Jesus had compassion on the crowds, on the sick man, on the grieving sisters, and he chose to act in love because He understood true love. We can have compassion on the grieving. We can act in love because we have a perfect example of ultimate love. 

It is a commandment, but it is also a choice.


And lest we forget, there is also great freedom in the Gospel. 
We are, in fact, free to run and hide from the hard realities around us. We are also free to love the unlovable, knowing that our feelings may get hurt, our phone calls may go unanswered and there may never be a 'thank you' uttered for our efforts. We are free to live in a bubble, never venturing outside our comfort zone. 

But we are also free to serve, understanding that we may be a causality. 
We are free to love and serve because we have been loved with wild abandon. 

7 comments:

Katie said...

Ebe this is beautiful! I haven't commented in a while but I'm still reading and just wanted to thank you for this message about love!

Kelly said...

I always love to read what you write.

Sara said...

Ebe,
Ohhh I could relate to a lot of what you said in that post. I struggle with that too now as I think of the possibility of losing Samuel... what would I do, how would I react and interact with people. It is sort of this fear looming underneath all the worry!

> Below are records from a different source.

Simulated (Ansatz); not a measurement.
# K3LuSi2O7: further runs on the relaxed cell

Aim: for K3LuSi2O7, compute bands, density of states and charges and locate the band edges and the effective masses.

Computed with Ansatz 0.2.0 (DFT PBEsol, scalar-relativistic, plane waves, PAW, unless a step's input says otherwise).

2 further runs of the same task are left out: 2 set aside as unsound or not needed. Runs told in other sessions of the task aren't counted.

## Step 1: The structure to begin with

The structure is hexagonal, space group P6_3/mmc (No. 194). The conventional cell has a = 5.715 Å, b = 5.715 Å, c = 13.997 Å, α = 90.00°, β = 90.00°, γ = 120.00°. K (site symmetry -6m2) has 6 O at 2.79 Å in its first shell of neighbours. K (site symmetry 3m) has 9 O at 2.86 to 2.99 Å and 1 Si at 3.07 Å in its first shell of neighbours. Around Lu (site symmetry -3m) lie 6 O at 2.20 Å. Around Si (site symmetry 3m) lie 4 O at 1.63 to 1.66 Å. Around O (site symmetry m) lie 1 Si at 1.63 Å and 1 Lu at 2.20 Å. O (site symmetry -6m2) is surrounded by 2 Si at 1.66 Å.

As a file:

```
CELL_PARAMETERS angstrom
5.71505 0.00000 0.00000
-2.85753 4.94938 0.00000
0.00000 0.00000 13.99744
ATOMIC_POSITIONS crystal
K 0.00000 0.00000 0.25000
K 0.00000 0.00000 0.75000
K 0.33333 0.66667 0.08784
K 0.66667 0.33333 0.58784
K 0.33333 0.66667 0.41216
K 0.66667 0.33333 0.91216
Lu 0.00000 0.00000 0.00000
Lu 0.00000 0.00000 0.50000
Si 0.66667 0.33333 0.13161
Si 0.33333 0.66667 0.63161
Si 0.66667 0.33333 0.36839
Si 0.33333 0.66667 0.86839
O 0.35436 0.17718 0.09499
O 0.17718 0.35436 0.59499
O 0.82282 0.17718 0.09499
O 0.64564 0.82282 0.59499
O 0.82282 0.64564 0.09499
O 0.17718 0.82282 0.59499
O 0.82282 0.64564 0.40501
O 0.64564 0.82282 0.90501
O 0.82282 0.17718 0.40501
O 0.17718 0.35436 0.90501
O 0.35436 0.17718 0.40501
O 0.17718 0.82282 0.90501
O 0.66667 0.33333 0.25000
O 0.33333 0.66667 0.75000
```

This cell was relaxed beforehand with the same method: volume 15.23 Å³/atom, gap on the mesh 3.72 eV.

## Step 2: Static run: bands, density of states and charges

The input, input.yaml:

Ebe, thanks for sharing from your heart! Love you friend!
Sara

Open Air said...

Wow. That's it exactly! The part where you described the grieving person--hard to love, defensive, withdrawn..well, that's exactly how I've been feeling about myself lately. You just put it into words so eloquently.
Oh, and about the book, I think you definitely should write it. I think this post is case in point!
Thanks for sharing!
And for helping me feel less alone and crazy! :)

((Hugs!))

Malou's Mama said...

Wow, this is a really powerful post. I am going to remember it.

Miranda said...

Ebe,

This is so true but not just of grief of the death of a loved one. It true of anyone who has been and is going through a great deal of pain or disappointment in life. Grief is pain and disappointment. We are grieving the death of our babies because we have lost them and we miss them so but we are also grieving the disappointment of losing our hopes and dreams with them. I have come to find that death is not the only grief we can experience. There is grief of a life that we feel we have been robbed from. Grief in lost relationships, bad childhoods and broken families. There are many people hurting in the same way that we hurt from losing our babies.

It IS hard to love these people. I am one of them too. Having experienced more than one type of grief, I think we should look to give grace to others who may be grieving just the same as we are but in different ways.

Love,
Miranda

Cecilia said...

Yes. I don't often comment because I don't usually have more to add, but I had to say that you put words to a lot of the emotions that came with my grief.